Why I Wrote ‘In North Korea’
‘In North Korea’ tells the stories of a dozen ordinary people, so as to reveal the script that they have internalised, thereby enabling the bigger, truer picture to unfold.
On our journey Nick Danziger and I meet a farmer, a fisherman and the captain of the national football team. We spend a morning one hundred metres underground with a 22-year-old subway train dispatcher and two afternoons at the capital’s newly opened dolphinarium, a lavish entertainment complex created to convince North Koreans of their prosperity. At Migok we watch ‘volunteer labourers’ polish by hand the cement base of a roller skating rink. We travel to Nampo on the Youth Hero Road, an all-but-deserted strategic highway built by some 50,000 conscripts out of ‘patriotic duty’. At Pyongyang’s Museum of the Victorious Fatherland War, as the Korean War is known in the country, we interview a much-decorated national hero who boasts, ‘When I was eighteen years old I shot and killed 367 enemy soldiers.’

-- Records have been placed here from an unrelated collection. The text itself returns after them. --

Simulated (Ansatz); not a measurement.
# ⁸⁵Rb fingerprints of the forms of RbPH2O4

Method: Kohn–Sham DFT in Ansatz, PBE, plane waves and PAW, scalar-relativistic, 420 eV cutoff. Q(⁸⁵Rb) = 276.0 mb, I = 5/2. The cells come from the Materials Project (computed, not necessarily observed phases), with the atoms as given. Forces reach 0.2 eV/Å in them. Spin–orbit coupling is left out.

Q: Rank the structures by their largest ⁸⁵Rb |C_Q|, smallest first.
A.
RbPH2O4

As much as possible, we let the twelve men and women speak for themselves and to let the significant — and even perhaps more tellingly, the insignificant moments of their lives — reveal something of this singular country.
Today North Korea’s melodrama has reached a perilous phase. Its leaders continue to defy the international community with their weapons programme, conducting yet-more nuclear tests and launching long-range ballistic missiles. Some analysts believe that the country now has enough fissile material to make 20 bombs that could be used against South Korea and Japan. Within four years it may even have an operational submarine-based system, able to launch a nuclear strike on the US mainland.